The future of Scotland’s vital water and waste water services is the focus of a consultation which communities throughout the country are being asked to take part in. Scottish Water, the country’s publicly-owned utility, has asked for the views of its five million-plus customers to help determine how it can continue to deliver more than a billion litres of water a day over the next 25 years.
The company, the fourth largest water and waste water utility in the UK, also processes 945 million litres daily of waste water which it treats before returning safely to the environment.
Faced with a number of strategic challenges and issues over the coming decades, the results of the consultation will inform Scottish Water’s priorities for customers until 2046. Customers are being asked to participate through Your Water where they can find out more about Scottish Water’s ambitions for the next 25 years and complete the survey.

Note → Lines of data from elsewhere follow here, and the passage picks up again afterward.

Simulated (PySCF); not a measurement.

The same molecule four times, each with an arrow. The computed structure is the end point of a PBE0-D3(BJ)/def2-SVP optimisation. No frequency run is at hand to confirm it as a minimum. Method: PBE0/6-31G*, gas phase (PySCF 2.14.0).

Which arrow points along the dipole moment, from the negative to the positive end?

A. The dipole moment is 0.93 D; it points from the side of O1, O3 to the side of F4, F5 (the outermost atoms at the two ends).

Douglas Millican, Scottish Water’s Chief Executive, said: “To keep delivering a world-class water service, we must take a long-term view.
“It is essential that we seek to understand the likely future challenges and opportunities, making the right choices to support the needs of current and future customers. I look forward to hearing views from customers on our ambitions.”
There are three key ambitions which the utility wants to hear from customers on:
- Delivering a consistently leading customer experience
- Keeping customer prices low by driving further innovation and efficiency through smart investment choices
- Increasing the reliability, resilience and sustainability of our services to new and emerging challenges
Full details of the ambitions are set out in a new publication – Shaping the Future – and highlight how Scottish Water aims to focus on delivering high quality, great-tasting drinking water, manage and treat waste water, reduce rainwater entering sewers and protect the environment.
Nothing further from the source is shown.